27 November, 2009

Drying Out Wool and Flax

The streaky skein is taking a while to dry. Not that much of a problem for me, other than having to wait to see what it will look like knitted up with the red skein at the edge. (I expect it will look like a peppermint candy that ran in the rain.)

The other day I was talking to someone who said she was looking for ways to speed up the drying of skeins. She dyes yarn as part of her business.

I mentioned the Spin-X spin dryer machine. The blurbs for the Spin-X sound too good to be true, but the centrifugal force really does whip the water out of cloth. You're not really supposed to put sopping wet items in it. The manufacturer expects the stuff to be coming out of a washing machine. You're also not supposed to put the Spin-X to commercial use, but I told her there might be a commercial model that could handle frequent loads.

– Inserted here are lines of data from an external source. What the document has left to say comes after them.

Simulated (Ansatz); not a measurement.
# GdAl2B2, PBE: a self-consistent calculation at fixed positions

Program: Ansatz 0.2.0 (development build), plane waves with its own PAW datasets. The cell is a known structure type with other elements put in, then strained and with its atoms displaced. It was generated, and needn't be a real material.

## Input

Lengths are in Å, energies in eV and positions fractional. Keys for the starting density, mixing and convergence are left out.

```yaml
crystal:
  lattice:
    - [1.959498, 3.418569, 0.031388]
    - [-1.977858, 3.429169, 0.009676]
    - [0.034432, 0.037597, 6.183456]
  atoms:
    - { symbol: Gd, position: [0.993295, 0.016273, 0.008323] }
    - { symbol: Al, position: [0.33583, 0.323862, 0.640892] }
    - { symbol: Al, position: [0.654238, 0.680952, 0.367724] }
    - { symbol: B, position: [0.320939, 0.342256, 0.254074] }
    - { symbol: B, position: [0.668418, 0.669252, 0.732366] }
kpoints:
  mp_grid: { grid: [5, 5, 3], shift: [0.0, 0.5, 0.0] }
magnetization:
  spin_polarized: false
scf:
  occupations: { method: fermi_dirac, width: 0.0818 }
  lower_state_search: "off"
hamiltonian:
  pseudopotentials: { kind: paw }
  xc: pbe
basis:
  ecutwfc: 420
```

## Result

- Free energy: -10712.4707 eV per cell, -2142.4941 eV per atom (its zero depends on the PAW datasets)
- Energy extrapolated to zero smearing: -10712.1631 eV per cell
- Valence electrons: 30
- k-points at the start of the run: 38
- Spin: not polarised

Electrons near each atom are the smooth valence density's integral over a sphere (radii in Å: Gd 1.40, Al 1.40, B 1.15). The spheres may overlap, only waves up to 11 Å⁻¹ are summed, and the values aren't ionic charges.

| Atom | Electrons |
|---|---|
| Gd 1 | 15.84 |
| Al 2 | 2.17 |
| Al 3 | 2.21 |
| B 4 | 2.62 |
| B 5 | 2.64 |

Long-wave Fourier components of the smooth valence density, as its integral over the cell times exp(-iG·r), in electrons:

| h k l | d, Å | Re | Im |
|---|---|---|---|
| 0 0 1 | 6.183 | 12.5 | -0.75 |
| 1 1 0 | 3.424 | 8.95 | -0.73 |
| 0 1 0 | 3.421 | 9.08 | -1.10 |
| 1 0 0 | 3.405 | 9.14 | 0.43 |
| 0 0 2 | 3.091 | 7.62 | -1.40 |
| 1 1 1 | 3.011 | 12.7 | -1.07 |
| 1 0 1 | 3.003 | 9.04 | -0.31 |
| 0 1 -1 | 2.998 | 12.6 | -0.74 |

I also mentioned airing cupboards. I had the name wrong and said warming closet, I think, but I meant airing cupboards. I've never seen one. An airing cupboard figured in an English children's book I loved as a kid, Haffertee Finds a Place of His Own. This puts airing cupboards for me on a level with gingerbread houses in the forest and glass slippers, but really, a cupboard with a hot water tank in it acting as a radiator to keep linens dry in a damp English climate sounds plausible. Useful, even. And transferable to Vancouver Island's climate which is supposed to be the same as London's. The south end of the island, anyway. We have quite a lot of variation depending on whether you're inland, at sea level, up a mountain, and so on.

I read recently somewhere that people used to keep flax stricks in the airing cupboard, then hackle it once a year until they had very, very fine strands to spin.